Yesterday, a magazine came in the mail addressed to Squeegee Beckenheim and for a moment I felt this warm, radiating happiness. Then, I cried.
I remember the first time I received a magazine in the mail addressed to Squeegee Beckenheim or Tooky Clothespin. Calvin was so confused, but I immediately saw the Gilmore Girls reference and knew that my mom was behind it. Watching Gilmore Girls together was a staple of my high school years. My mom had many commonalities with Lorelei, and I saw myself in Rory. Squeegee Beckenheim and Tooky Clothespin are from an episode when Lorelei is trying to unsubscribe from a mountain of catalogs and mail from different businesses all sent to different fake names that she gave – most notably those two. I remember calling her and she cheerfully confirmed that it was from her. It was some free magazine deal that she had signed me up for on a whim. After smiling at the address labels the first few times I received them, I stopped thinking about or paying attention to them.

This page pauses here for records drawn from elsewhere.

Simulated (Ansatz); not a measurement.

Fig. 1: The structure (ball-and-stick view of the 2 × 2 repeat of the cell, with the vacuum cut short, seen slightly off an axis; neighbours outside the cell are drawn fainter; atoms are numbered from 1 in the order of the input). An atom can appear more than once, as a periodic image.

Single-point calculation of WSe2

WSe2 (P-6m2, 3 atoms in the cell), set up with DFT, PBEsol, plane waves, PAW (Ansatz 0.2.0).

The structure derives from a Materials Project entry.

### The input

Yesterday though, as we were getting back from the library, I looked at the address label. It is amazing how easily a random piece of junk mail can bring up so many emotions. I was already missing my mom so strongly in that moment. Books were a strongly treasured part of my childhood – my mom made sure of it, and I remember her telling me years ago how much Fiona was going to love books and that I needed to make sure she had room for lots of bookshelves in her room. My mom loved seeing kids in love with books.
Yesterday Fiona was happier than I have seen her in a while. She was enjoying her new discovery that homeschooling means more time that can be spent at the library and she spent the day eagerly reading armloads of books – not because she had to for school, but because she loves reading. Lately, she has been too worn out after school to feel like reading. And getting her to read those levelled readers assigned by schools was like pulling teeth – they were easy reads for her, but she didn’t want to have to. As Fiona excitedly went on and on about all her books yesterday, I so desperately wanted to share that moment with my mom. She would have been so thrilled to see that light back in Fiona, especially since it came from books.
So, when I grabbed that mail and saw the label, it felt like a warm hug from my mom right when I was missing her most that day. I was immediately reminded of so many warm and loving memories of my mom – thanks to a simple piece of mail. Then, I cried because she is gone. Bittersweet has become the daily feeling around here since losing my mom, I miss her every day.